This paper documents the views of children and their caregivers about an impending relocation (that has been on the cards for a while) in the context of plans for central areas of Addis Ababa and Hawassa to be developed.
The findings suggest that most of the children and their caregivers have heard about the planned relocation from various sources. A significant proportion of caregivers mentioned promises made to them, mainly regarding improvements in housing and services, notably water and electricity. However, they did not have any clear idea about the likely timing of the move, an indication that the people most directly concerned have not been sufficiently involved and consulted in the planning process. Some suggested that they would need time to prepare for relocation. A significant proportion of the caregivers and some children know people who have already been moved, confirming that this is a fairly common experience in the two cities.

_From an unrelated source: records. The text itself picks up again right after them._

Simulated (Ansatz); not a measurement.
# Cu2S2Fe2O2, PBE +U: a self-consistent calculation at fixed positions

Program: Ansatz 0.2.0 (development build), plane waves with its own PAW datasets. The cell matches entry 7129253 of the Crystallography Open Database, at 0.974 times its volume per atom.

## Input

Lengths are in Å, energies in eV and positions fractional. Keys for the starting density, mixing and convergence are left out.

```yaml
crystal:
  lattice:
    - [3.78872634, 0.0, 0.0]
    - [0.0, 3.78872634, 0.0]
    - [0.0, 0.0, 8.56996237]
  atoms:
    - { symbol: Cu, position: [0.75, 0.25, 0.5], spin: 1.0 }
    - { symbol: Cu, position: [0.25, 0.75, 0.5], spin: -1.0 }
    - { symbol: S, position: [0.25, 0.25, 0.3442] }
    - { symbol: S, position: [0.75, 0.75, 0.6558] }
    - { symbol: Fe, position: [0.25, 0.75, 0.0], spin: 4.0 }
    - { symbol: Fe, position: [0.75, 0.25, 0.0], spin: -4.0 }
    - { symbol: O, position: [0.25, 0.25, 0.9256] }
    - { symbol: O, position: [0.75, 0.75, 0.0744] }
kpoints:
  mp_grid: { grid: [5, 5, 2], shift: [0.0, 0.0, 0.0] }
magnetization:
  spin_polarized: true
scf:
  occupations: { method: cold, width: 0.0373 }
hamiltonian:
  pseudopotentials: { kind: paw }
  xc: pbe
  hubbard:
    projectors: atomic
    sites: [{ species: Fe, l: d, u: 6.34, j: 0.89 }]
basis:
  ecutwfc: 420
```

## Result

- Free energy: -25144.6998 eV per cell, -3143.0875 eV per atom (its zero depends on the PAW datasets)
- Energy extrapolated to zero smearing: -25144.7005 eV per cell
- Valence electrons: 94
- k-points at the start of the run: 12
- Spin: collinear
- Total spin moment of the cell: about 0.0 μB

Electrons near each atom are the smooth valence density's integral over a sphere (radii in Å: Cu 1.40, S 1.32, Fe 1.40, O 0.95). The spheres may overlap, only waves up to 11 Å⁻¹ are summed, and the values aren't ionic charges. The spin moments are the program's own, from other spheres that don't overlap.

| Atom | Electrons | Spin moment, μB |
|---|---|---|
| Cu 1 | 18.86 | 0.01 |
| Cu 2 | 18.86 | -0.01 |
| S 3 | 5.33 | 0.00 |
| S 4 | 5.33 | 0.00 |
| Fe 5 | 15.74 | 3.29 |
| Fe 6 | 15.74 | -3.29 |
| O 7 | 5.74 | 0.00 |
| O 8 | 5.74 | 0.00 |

Most children and their caregivers were hopeful that they will experience improvements in housing and sanitation, and girls valued the prospect of having better toilets and kitchens. Some caregivers felt that the new relocation areas would be better for bringing up children. However, children and adults both expressed major misgivings. They feared losing sources of livelihood in informal activities in the city centre and worried about finding a place to live. Some mentioned concerns that services, notably health care and education, would become unavailable, distant, poor quality or unaffordable; others feared the loss of existing close-knit relations with neighbours, friends and relatives. A few, particularly elderly caregivers, were strongly opposed to the relocation. Others, however, were optimistic suggesting that whatever happens they will be better off living elsewhere.
The issue of urban development and the resulting relocation has important policy implications. Poor people living in inner city areas would prefer to remain in the same area where their livelihoods are based after the area is redeveloped; reserving part of these areas for housing for the urban poor would therefore be an equitable pro-poor policy. Given their poverty, replacement housing in condominiums or other affordable housing schemes deserve priority since they are unable to build housing on their own. Greater participatory planning, involving not simply transparent, timely advance information and adequate compensation and/or replacement housing, but involvement of communities in the planning and execution of the relocation would be an improvement on the current process. Redevelopment and relocation in stages could also prevent unnecessary excessive disruptions. In the new relocation areas, the development of adequate infrastructure and services, as well as the linkages between housing, livelihood opportunities and recreational facilities, especially for children, deserve greater consideration.